I came across this article, “Hoping to prevent gray ground beef, MU researchers see red with LED lights” by Steve Everly, January 18, 2015 and it looks at a study using LED lights.
Light and oxygen help turn the color of ground beef into a light gray or brown color. However, those beef samples that were under the LED lighting fared much better. LED lighting is much cooler and as a result the temperature is not nearly as warm as traditional lighting. “As the article indicates, the discolored hamburger can still be safe, but the appearance makes it tough to sell”
With respect to shelf life, here was the biggest finding of the article,
That LEDs could change the math was clear in the University of Missouri tests. They added a day to bright red hamburger, and even after a week the patties still had some speckles of red. The fluorescent-lit patties started showing discoloring in the third day.
LED lighting is starting to be installed in several retail grocers in the Greater Kansas City ARea.

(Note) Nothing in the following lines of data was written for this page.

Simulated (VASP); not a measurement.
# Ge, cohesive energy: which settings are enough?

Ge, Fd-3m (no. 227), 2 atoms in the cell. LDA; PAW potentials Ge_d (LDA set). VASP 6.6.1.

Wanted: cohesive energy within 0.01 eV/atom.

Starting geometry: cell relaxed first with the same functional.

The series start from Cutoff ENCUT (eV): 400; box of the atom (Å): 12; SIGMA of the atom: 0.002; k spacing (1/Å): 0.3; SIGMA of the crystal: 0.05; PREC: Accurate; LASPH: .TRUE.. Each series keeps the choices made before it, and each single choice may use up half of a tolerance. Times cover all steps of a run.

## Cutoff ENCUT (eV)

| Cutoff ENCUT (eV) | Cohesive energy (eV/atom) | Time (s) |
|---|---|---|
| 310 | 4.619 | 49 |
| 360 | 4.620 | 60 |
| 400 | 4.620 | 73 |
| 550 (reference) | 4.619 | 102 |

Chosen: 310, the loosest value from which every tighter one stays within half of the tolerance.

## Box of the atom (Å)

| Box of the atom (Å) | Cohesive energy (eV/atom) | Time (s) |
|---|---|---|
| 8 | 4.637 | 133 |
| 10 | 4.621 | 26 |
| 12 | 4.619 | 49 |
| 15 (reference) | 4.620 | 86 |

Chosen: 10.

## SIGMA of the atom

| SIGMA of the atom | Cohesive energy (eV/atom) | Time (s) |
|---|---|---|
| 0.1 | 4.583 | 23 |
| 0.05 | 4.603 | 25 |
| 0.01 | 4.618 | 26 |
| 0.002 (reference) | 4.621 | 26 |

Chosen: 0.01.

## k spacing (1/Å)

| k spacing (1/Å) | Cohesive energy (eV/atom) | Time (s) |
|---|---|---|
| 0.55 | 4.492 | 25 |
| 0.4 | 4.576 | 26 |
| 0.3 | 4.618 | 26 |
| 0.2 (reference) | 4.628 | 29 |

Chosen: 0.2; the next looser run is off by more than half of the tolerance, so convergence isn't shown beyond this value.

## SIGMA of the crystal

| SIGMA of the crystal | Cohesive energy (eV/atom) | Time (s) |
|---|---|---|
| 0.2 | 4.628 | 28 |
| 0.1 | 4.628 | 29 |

Jon McCormick, executive director of the Retail Grocers Association of Greater Kansas City, said area grocers have begun installing meat and other display cases lit with LEDs “across the Kansas City metro.” The cooler light is also helping in other ways such as helping prevent frost on the glass doors of frozen-food display cases.
In summary, the meat industry has tried to find ways to make meat last longer. Adding another day with LED technology would be a huge step toward in that direction.